Making the First Move
If you don’t move first you aren’t leading. But, don’t move first every time.
Passion, vision, and compassion propel leadership-action. Leaders step in where others step back.
All leaders move toward:
Wise leaders move toward:
- People over opportunities. People are leadership’s greatest opportunity, period.
- Failure. Failure isn’t sought it’s leveraged. Fools run from failure. Leaders fail well because failure is progress. Leaders peel the scab off, learn and go.
- Conflict. Clarity is the child of conflict used well.
Bonus: Move first toward those who offend you.
“Wise” applies best to the second list because it’s not intuitive.
Foolish leaders prefer telling to listening, for example. Additionally, wise leaders learn apologizing first is strength not weakness.
About the first list:
Focus is the hardest part of passion.
Unfocused passion, vision, and compassion are the enemies of success. Selective wisdom is the mother of success. Unfocused passion is the father of destruction. Inexperienced leaders act like squirrels on steroids when new opportunities emerge.
My problem is I’ve never seen an opportunity I didn’t like.
Your inclination to move first invites resistance because it destabilizes, disturbs, and disrupts. You may wrongly view resistance as the enemy. Move toward resistance. Pushing through resistance is the pursuit of alignment.
All leaders move first but wise leaders learn the power of moving second. It’s not natural, but, wise leaders learn to be first at letting others go first. View moving second as leadership development – enhancing capacity – not passive resignation.
What are the dangers or frustrations of moving first?
How can leaders move first in ways that bring others with them?
I really identify with this article. Especially moving toward conflict. I had an experience with a leader that would avoid conflict at all costs. All this did was make small problems cause big catastrophes. It broke down communication. It caused everyone to lose this leader’s trust. It would cause more conflict than facing the initial conflict.
Thanks for fleshing out the idea of moving toward conflict. On one hand, anyone who loves conflict is scary to me…on the other, as you indicate, running from it serves to make matters worse.

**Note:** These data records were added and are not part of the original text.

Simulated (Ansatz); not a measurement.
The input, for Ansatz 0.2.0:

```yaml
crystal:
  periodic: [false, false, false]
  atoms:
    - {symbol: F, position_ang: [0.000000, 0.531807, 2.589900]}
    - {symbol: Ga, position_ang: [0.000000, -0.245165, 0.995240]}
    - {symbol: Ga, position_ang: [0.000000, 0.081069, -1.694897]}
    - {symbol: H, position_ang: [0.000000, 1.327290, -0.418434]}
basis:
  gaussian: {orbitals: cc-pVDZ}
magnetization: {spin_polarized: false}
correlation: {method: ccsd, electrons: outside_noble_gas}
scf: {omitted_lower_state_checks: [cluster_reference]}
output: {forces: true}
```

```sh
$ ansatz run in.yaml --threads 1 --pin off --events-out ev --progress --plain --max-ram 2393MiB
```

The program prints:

I think leaders move forward and bring other with them when they are clear and consistent in their actions. I like that quote, “clarity is the child of conflict used well.”
Part of our role as leaders is to support and raise up others. Leading, as you have rightfully said, is not always about going first or being seen, but it is about being present and always accountable.
It took me years to realize that being first to help others move first multiplied my impact as a leader.As always, thank you Martina for adding so much value to LF conversations.
The danger of moving first is frustration in case of failure. Those who always expect success get frustration but leaders walk on razor’s edge. They know even dark side of moving first. I always believe back to dark side is bright side. And leaders visualize that. Fearful people generally do not move first because they are not ready to accept darkness in their effort.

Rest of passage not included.